Where Arnold, Sly and all their cohorts went wrong was that, uncharacteristically, they surrendered immediately instead of going on the offensive.
Following “Die Hard”, which Stallone and Schwarzenegger both turned down*, the action movie genre shifted. This is how we ended up with “Cliffhanger”, which is basically just “Die Hard” on a mountain, and “Total Recall”, in which Arnold was supposedly just an average construction worker. (Walk past a building site sometime and see if you notice anyone built like that…) Attempts at realism were starting to make these guys look silly.
It only got worse. As heroes became more believable, Stallone - who, let’s not forget, made his name by writing a heartfelt drama about a slow-witted, down on his luck boxer - tried to cope with the sea change by appearing in bleaker and bleaker roles, from his burned-out veteran in “Assassins” to his baffling “Get Carter” re-tread, at no point capturing his former box office glory.
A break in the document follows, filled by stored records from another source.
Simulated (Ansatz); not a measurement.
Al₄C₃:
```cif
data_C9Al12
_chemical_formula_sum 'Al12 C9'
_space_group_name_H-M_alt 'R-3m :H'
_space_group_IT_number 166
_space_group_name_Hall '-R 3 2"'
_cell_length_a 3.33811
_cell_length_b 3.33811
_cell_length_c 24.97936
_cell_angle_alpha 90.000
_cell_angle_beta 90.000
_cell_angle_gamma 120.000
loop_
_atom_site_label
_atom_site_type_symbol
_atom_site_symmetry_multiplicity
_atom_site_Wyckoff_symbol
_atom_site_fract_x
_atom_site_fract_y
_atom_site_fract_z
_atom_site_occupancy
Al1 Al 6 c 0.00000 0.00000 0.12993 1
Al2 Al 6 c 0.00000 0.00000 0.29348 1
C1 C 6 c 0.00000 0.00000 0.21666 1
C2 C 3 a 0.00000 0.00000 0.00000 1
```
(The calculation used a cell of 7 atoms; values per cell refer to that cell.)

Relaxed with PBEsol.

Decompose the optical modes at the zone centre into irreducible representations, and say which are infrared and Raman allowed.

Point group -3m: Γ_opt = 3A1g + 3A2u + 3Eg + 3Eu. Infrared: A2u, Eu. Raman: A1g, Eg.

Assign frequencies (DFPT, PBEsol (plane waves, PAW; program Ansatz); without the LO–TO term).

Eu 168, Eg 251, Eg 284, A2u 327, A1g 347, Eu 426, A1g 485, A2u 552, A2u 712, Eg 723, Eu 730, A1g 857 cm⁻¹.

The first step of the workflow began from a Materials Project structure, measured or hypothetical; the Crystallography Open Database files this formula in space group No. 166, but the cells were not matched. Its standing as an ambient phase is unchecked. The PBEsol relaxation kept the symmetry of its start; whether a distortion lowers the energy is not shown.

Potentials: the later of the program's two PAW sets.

Schwarzenegger meanwhile tried to play himself down in the mediocre “Eraser” and attempted high camp - disastrously - in “Batman and Robin.”
By the early 2000’s, it seemed like the era of the superhuman action star was over. Stallone was a joke, Schwarzenegger had moved into politics, and Van Damme - always the "other guy" - was now going straight to DVD. And to rehab just afterwards.
We wanted our fictional special forces soldiers and assassins to look realistic; most special forces guys are small, lean, flinty men who can run marathons without breaking a sweat. They’re trained to be durable and tenacious, not to be able to bench press fire engines.
Then it happened.
Stallone lurched worryingly out of obscurity and convinced some idiot, somewhere, to fund another “Rocky” movie.
Fans were aghast. What the fuck was Sylvester Stallone - at this point a has-been in his late fifties - thinking?! Who would ever spend money seeing that movie?!
Then, Stallone went and did something doubly insane, and made a decent, engaging, worthwhile film.
Cynics were stunned.
In an eerie moment of deja vu, Sly then parlayed his warm, human, well-received movie into a career of blowing shit up for entertainment.
He started with another "Rambo" film, in which his monosyllabic vet shot, gutted, and throat-crushed more people than in any other movie in history.
Next he set his sights on“The Expendables”, which, although never troubling the intellectual critics, did at least give us a shitload of action stars, an ending in which literally everything blew up, and a sequel that promises even more of the same brand of lunacy.
So why am I worried?
Because Arnold and Sly, the two biggest proponents of the “hugely muscled superman” brand of action film, have never really learned.
Arnie’s next solo effort sees him play a small town desert sheriff who is reluctantly involved in the apprehension of a drug cartel leader.
From what we know of Arnold, does he have the acting chops to pull of an emotion as subtle as “reluctant” ?!
Shit no.
Arnold can barely pull off the difference between “Keira Knightley offered me a blow job” and “just stepped in a bear trap.”
Also, nobody will be able to satisfactorily explain why the town of Buttfuck, Nevada elected a giant Austrian sex pest as sheriff. (The script gets a pass on this, as nobody ever explained why the people of California elected him governor, either.)
After that, Arnold and Sly are teaming up again in “The Tomb,” in which Stallone is a security expert who is framed and jailed next to Arnold’s veteran convict.
There’s a reason why, years ago, we bought Stallone as a kind-but-slow-witted pugilist.
It’s the exact same reason we won’t buy him as a high-tech security expert.
Arnold, meanwhile, could only pull off that role if the veteran con in question was, in fact, a slightly wooden Austrian man.
The problem with the two-tier nature of action films is this: We don’t WANT our steroidal giants trying to play the everyman roles, anymore than we want Matt Damon twin-wielding Uzis on top of an exploding bus.
And sadly, as nobody seems to appreciate the dumb, cartoony appeal of old school action movies, and given the state of modern actors, we might just have to abandon the concept of invincible bodybuilders hacking miscast ethnic minorities to death next to artificial palm trees altogether.
Otherwise, things might end up getting silly.
*So did Richard Gere, but hey, all for the best. None of those actors would have been right.